Anyway, Spader visits the guidance counselor, who exposits all over the young man. Seems Spader used to go to a prep school and screwed it up. He’s a ne’er do well, a rogue, a rascal, a rapscallion! Someone should alert the local constabulary and the vicar! And now he’s at Lawson High, a place that would require fewer locker room rapes to qualify as merely nightmarish. (Also, that’s not a rape joke. That’s foreshadowing. Put a pin in that.)

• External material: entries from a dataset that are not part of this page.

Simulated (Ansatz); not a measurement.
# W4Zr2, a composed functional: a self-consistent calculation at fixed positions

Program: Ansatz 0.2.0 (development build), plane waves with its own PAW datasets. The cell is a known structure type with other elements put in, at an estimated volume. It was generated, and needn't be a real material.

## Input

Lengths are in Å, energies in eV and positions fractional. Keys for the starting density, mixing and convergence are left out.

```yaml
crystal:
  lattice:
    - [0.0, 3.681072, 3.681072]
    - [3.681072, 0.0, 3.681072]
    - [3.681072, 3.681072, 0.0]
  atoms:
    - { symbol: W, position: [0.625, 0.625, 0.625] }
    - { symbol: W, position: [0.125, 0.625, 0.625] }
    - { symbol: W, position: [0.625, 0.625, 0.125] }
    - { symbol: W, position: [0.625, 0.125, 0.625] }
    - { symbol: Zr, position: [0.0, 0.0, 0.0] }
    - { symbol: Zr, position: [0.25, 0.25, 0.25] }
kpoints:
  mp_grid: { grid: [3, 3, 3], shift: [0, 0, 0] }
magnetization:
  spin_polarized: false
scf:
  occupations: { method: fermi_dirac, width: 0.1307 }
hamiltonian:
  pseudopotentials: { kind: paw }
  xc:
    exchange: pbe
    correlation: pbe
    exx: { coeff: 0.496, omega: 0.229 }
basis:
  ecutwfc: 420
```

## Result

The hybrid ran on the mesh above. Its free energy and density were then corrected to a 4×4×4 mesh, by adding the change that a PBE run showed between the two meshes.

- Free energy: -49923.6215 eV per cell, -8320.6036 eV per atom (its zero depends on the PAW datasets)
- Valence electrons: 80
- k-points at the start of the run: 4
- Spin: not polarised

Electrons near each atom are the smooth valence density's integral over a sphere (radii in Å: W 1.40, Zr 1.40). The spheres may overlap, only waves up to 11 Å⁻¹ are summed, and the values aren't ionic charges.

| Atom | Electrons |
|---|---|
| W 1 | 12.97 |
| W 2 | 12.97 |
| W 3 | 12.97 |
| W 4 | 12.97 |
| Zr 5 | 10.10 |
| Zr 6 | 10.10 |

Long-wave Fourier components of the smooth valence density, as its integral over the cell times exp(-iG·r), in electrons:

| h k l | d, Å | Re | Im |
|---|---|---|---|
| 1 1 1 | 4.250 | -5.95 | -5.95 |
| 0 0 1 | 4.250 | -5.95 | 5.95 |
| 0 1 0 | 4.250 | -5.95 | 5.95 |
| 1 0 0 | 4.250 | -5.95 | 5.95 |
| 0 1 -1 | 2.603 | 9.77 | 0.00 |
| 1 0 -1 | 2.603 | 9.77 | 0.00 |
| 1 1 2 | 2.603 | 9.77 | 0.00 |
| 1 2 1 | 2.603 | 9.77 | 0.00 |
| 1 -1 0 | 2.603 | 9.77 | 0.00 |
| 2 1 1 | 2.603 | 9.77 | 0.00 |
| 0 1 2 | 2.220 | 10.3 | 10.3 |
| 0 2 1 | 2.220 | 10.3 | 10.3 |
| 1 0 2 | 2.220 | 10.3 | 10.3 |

The gang steals Spader’s bike and wrecks it, which was a huge danger in Reseda during the mid-‘80s. While Spader is upset at the gang, he desperately wants to smell the aggressively crimped hair of Frankie (Kim Richards), Nick’s girlfriend. Things get worse when Spader shows up at a party, dances with Frankie, and later Mickey. The gang, upset about this turn, assaults Spader and steals the car he stole. They’re promptly pulled over and arrested for car theft, although for some reason are almost immediately set free. They must have Lindsay Lohan’s lawyer.
At this point, Spader’s older brother Brian enters the narrative, mostly to show what Spader was supposed to become. Namely, a successful businessman or lawyer or something. Spader chafed under those expectations. He just wants to live! Turns out that dad used to be rich and successful, but somehow Spader fucked it all up and now dad drives a cab. Also, dad is played by Matt Clark, who you might remember as Andrea’s dad in “Did You Hear What Happened to Andrea?”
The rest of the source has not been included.